‘The Lincoln Lawyer’ Is Warmed-Over David E. Kelley: TV Review

The Lincoln Lawyer
LARA SOLANKI/NETFLIX

David E. Kelley never went away, exactly, but his brand of high-middlebrow drama conveyed with alternating froth and gravity has been particularly thick on the ground of late. Earlier this spring, Netflix debuted his “Anatomy of a Scandal,” following on a run of recent successes that has also included “Nine Perfect Strangers,” “The Undoing,” and “Big Little Lies,” all starring Nicole Kidman.

With “The Lincoln Lawyer,” Kelley continues his recent alliance with Netflix (though the series was initially intended to air on CBS and is produced by A+E Studios). He also — as he did with his trio of Kidman series, which were all literary adaptations — sublimates his vision to that of another author. Here, he’s adapting the work of novelist Michael Connelly, whose character Mickey Haller runs his law practice from the backseat of the titular town car, driving around a Los Angeles full of potential clients. Manuel Garcia-Rulfo plays Mickey as a wounded creature — just emerging from opioid addiction after an accident, we’re told — who is governed by a belief in his lawyering abilities.

Mickey’s attempts to stay on the straight and narrow make for one narrative thread in this series, emphasized by his working relationship with the recovering addict he hires as his driver (played by Jazz Raycole). Elsewhere, “The Lincoln Lawyer” turns its attention to his work on behalf of a tech genius on trial for murder who insists that, for the sake of his company’s image and solvency, he be found not merely not guilty but innocent. This allows for a certain Kelleyish willingness to lecture the audience on the ins and outs of trial law.

Kelley’s belief in the inherent intrigue of the legal process helps him along; one can sense enthusiasm undergirding, say, an episode built around the jury-selection process. But others of the creator’s tricks fail him, like a tendency to lean hard on the quirkiness of bit players studded through the story, seemingly intended as a sort of comic relief that doesn’t consistently land. (Would you believe, for instance, that one of Mickey’s clients is a college student who can’t stop nude sunbathing and thinks Americans are uptight?) There’s a seeming attempt to graft on some of the zany zing of the “Ally McBeal” days here.
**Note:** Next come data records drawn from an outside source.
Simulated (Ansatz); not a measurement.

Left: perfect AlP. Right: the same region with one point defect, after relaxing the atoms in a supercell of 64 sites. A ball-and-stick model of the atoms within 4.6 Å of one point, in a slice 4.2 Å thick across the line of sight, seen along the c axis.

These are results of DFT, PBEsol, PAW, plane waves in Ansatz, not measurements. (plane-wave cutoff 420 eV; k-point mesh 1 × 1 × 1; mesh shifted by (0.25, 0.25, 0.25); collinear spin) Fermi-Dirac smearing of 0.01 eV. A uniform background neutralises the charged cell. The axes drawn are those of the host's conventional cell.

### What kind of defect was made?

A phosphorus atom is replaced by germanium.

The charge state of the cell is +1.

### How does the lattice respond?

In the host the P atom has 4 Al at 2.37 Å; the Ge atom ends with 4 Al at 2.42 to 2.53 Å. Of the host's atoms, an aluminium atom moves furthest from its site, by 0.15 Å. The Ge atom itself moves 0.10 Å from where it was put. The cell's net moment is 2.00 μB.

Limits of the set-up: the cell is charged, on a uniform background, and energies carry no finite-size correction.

And that show, as with other Kelley properties, had a dynamic lead; Garcia-Rulfo is an appealing performer, but he’s surprisingly low-key. His Mickey can feel in demeanor like a character to whom things happen, even as the script and story insist his mind is constantly whirring with possibilities. To wit: Exchanges between Garcia-Rulfo and his ex-wives, played by Neve Campbell and Becki Newton as two legal professionals both very much a part of his present-day life, seem to get all their snap from the women, and courtroom scenes are often strangely sapped of energy (hardly a complaint one is used to making about a Kelley series). At its best, the Kelley legal drama has real bite and something to say. In “The Lincoln Lawyer,” working off of a novelist’s script, Kelley amasses incident — personal and family drama along with court cases — but doesn’t quite pull it all together.

“The Lincoln Lawyer” debuts Friday, May 13, on Netflix.